Horror and Architecture
Architecture can provoke deep unease and even revulsion. Why? What fundamental chords are being triggered?
One may interpret – in a reductive way – a number of architectural movements as deliberate rejections of preceding orders. The Gothic was a rejection of the Romanesque and the classical a revival of ancient orders to replace the Gothic. The Neo-Gothic architecture of the Georgian and Victorian ages was a repudiation of the hegemony of Classicism, typified by the Palladianism. Art Nouveau may be the most categorical assertion of abnormal architectural values: the organic over the artificial, the fluid over the stable, the exaggerated curve over the geometrical curve, the asymmetrical over the symmetrical, its extravagant verticality and excessive detail. Art Nouveau represents the triumph of the illogical and irrational and a defiance of liberalist materialist progressivism (as found in linear conceptions of stylistic evolution), albeit through its own liberalist creed: breaking rather than developing tradition, prioritising originality, playfulness and perversity. In that respect, Art Nouveau is the prime medium of horror in architecture.

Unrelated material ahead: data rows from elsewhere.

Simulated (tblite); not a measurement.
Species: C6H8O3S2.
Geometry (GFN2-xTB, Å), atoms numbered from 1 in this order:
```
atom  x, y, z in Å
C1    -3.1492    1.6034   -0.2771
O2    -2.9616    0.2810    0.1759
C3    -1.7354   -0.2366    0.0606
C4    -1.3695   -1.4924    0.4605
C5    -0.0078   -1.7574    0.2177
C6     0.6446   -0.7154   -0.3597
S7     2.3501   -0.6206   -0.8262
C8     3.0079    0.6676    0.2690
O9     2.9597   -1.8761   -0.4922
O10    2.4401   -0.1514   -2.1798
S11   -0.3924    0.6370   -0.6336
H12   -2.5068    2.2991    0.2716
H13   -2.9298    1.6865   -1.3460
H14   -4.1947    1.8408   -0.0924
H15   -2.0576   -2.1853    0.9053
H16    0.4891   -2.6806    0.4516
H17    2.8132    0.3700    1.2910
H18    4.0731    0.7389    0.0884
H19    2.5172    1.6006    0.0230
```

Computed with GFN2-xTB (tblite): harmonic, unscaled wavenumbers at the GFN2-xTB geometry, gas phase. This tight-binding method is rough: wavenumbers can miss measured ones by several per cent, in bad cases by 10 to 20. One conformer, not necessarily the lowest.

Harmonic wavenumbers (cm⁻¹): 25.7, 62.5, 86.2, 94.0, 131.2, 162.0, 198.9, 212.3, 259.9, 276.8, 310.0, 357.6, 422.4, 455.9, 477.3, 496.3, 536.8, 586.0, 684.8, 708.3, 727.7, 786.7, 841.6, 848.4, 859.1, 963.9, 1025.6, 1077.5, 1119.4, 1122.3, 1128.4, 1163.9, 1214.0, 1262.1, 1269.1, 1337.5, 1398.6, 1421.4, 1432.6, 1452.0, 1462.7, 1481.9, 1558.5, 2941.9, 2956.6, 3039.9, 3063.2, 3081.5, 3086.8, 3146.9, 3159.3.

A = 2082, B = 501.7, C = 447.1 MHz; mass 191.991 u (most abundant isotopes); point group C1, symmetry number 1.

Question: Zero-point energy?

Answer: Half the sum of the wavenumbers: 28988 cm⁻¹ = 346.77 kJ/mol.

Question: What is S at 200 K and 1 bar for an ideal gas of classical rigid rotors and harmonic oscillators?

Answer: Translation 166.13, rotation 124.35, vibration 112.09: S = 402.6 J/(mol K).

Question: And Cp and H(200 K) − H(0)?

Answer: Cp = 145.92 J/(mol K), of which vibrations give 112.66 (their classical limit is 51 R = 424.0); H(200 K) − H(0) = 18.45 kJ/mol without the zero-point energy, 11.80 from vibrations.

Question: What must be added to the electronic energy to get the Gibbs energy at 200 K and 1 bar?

Are buildings deliberately made to unsettle? Well, certain buildings definitely are. The architecture of Daniel Libeskind in his Jewish Museum (2001) is intentionally unsettling, meant to make us experience a feeling of dislocation equivalent to that of the Jewish diaspora, as seen by Libeskind. Architecture that flaunts the established norms - as typified by Art Nouveau’s provocation - can be a strategy to assert new values or simply as a fashion to which ambitious architects (and patrons) wish to attach themselves. Sometimes absurdity is involuntary and the product of mismatching abilities, capacities, systems and expectations. It can be accidental.
Joshua Comaroff and Ong Ker-Shing (in Horror in Architecture: The Reanimated Edition, 2023, University of Minnesota Press) describe horror as a means of conveying the sublime, which confounds reason and elicits in the subject a feeling of wonder and fear. They go on to observe that horror is nowadays discredited and low status, the province of pulp fiction and formulaic films, and no longer considered a means of powerful expression but rather one of titillation driven by commercial imperatives.
Body horror is a good analogy to our responses to deviant architecture. Our sense of normality is determined by our understanding of reality as conditioned by the bodies we see around us. Deviation from the norm induces horror and pity, in that order. Any deviation is antithetical to normalcy. (For a greater insight into this concept, it is worth reading John Wyndham’s novel The Chrysalids, which depicts a society founded on a purity doctrine based on an elevated sense of normalcy and purity.) The book addresses causes of architectural transgression including doubles, exquisite corpses (the hybrid), partial vacancy, reflexivity, incontinent objects, homunculism and gigantism, distortion and disproportion, blobs and other topics.